Requeuing jobs
After implementing checkpointing in your script, you have the option to set up automatic job requeuing in case your job gets cancelled. This is done by modifying a bash script that will automatically requeue the job if it's terminated due to exceeding the time limit. You can find an example script, requeue.sh
, on AI-LAB at /ceph/course/claaudia/docs/requeue.sh
.
Disclaimer
Using requeuing is done at your own risk. This guide is intended as a reference, but requeuing your jobs is entirely the responsibility of the user. There may be errors or inaccuracies within this guide. If you encounter any issues or discover mistakes, we encourage you to provide feedback so we can improve. You can submit your feedback here.
#!/bin/bash
#SBATCH --job-name=requeue_example
#SBATCH --time=00:01:00
#SBATCH --signal=B:SIGTERM@30
#SBATCH --gres=gpu:1
#SBATCH --cpus-per-task=15
#SBATCH --mem=24G
#####################################################################################
# tweak this to fit your needs
max_restarts=4
# Fetch the current restarts value from the job context
scontext=$(scontrol show job ${SLURM_JOB_ID})

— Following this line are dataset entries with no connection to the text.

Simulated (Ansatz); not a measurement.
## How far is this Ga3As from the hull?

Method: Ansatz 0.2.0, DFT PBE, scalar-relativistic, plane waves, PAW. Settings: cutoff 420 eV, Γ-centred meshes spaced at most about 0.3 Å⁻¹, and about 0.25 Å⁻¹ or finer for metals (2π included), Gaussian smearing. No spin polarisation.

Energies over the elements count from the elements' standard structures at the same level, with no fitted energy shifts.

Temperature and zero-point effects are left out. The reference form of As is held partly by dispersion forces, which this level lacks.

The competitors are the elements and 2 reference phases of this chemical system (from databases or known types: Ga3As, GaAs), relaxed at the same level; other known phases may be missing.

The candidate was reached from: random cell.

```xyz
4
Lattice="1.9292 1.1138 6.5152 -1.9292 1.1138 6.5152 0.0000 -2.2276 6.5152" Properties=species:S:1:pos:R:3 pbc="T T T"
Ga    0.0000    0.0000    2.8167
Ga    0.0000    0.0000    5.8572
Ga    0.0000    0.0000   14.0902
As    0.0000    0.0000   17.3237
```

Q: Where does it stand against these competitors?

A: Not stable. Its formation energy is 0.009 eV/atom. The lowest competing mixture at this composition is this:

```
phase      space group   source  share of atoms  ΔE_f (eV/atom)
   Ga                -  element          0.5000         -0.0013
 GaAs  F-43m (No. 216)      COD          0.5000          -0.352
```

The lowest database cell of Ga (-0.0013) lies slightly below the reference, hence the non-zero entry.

restarts=$(echo ${scontext} | grep -o 'Restarts=[0-9]*' | cut -d= -f2)
# If no restarts found, it's the first run, so set restarts to 0
iteration=${restarts:-0}
# Dynamically set output and error filenames using job ID and iteration
outfile="${SLURM_JOB_ID}_${iteration}.out"
errfile="${SLURM_JOB_ID}_${iteration}.err"
# Print the filenames for debugging
echo "Output file: ${outfile}"
echo "Error file: ${errfile}"
## Define a term-handler function to be executed ##
## when the job gets the SIGTERM (before timeout) ##
term_handler()
{
echo "Executing term handler at $(date)"
if [[ $restarts -lt $max_restarts ]]; then
# Requeue the job, allowing it to restart with incremented iteration
scontrol requeue ${SLURM_JOB_ID}
exit 0
else
echo "Maximum restarts reached, exiting."
exit 1
fi
}
# Trap SIGTERM to execute the term_handler when the job gets terminated
trap 'term_handler' SIGTERM
#######################################################################################
# Use srun to dynamically specify the output and error files
srun --output="${outfile}" --error="${errfile}" singularity exec --nv /ceph/container/pytorch/pytorch_24.09.sif python torch_bm.py
In this script, we will run a PyTorch script (located at /ceph/course/claaudia/docs/torch_bm.py
) using the PyTorch container /ceph/container/pytorch/pytorch_24.09.sif
. You can modify this to run any script or container you need. Key parameters to pay attention to are:
#SBATCH --time=00:01:00
: This sets the time limit for your job. If your job exceeds this limit, it will be cancelled. If not specified, the default time limit is 12 hours.#SBATCH --signal=B:SIGTERM@30
: This tells Slurm to send a SIGTERM signal 30 seconds before the job reaches the time limit, giving the job time to handle termination gracefully.max_restarts=4
: This defines the maximum number of times your job will be automatically requeued if it gets cancelled. In this example, the job will be requeued up to four times before it is finally terminated.